The shift from farm to factory, village to town, continued through the 1950s, 1960s, and 1970s. In the Soviet Union as a whole, the percentage of the labour force working in agriculture and forestry dropped from 46 percent in 1950 to 39 percent in 1960 and 22 percent in 1975. The Armenians started below the Soviet average in 1950. Fifty percent of Armenian labour worked in agriculture and forestry in the last years of Stalin, but that figure rapidly dropped to 35 percent in 1960 and to 20 percent in 1975. As for industry, Armenian workers made up only 24 percent of the labour force in 1950 and grew to 32 percent in 1960 and to 38 percent in 1975, thus reaching the all-USSR level and surpassing the levels of Azerbaijan (28 percent) and Georgia (27 percent). Armenian peasants, who had made up over 80 percent of the republic's population in 1920, were only 20 percent by the end of 1970s. Only a third of Armenians continued to live in the countryside in the early 1980s, while two-thirds lived in towns and cities. After sixty years of Soviet-style modernisation, Armenia had become a predominantly urban and industrial society.

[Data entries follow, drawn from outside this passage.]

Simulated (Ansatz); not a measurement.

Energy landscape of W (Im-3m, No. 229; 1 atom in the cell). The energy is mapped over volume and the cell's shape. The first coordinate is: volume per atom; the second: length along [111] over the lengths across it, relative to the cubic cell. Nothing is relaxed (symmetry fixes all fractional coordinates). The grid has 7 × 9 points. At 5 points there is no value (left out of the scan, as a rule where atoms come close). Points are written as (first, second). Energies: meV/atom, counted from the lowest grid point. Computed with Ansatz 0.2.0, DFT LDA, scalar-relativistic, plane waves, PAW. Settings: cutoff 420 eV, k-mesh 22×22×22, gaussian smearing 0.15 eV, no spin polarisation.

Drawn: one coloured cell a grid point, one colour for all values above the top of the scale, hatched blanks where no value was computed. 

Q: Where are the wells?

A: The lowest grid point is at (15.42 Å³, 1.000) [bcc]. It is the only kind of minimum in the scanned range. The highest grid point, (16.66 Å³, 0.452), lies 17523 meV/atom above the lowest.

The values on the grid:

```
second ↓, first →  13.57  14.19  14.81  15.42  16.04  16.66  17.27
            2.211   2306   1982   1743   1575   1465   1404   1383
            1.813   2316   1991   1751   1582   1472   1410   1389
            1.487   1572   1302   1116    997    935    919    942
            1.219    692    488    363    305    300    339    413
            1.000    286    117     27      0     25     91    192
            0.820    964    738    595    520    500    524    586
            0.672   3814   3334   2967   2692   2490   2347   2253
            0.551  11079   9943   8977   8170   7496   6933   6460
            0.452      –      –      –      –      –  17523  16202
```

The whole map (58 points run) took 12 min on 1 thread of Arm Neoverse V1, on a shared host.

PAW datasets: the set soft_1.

The post-Stalin decades were marked by rapid industrial growth in Armenia. From 1950 to 1978 Armenian industrial output rose at an average annual rate of 9.9 percent, exceeding the rates of Georgia (8.2 percent) and Azerbaijan (7.4 percent) as well as that of the USSR as a whole. However, on a per capita basis Armenia (and Georgia and Azerbaijan as well) grew slower industrially than the USSR average. Nevertheless, from a minuscule industry based almost entirely on copper mining and cognac distilling, Armenia has developed an advanced machinery industry with a highly skilled labour force. Forty percent of industrial workers in Armenia were in the machine industries, building electrical equipment, motors, and machine tools. By 1978 Armenian industrial production was 335 times greater than it had been in 1913. Though poorer by most indices than the Soviet Union in general, Armenia was significantly better of materially than its Muslim neighbours, Turkey and Persia, and had obviously benefited economically from its association with the rest of the Soviet Union.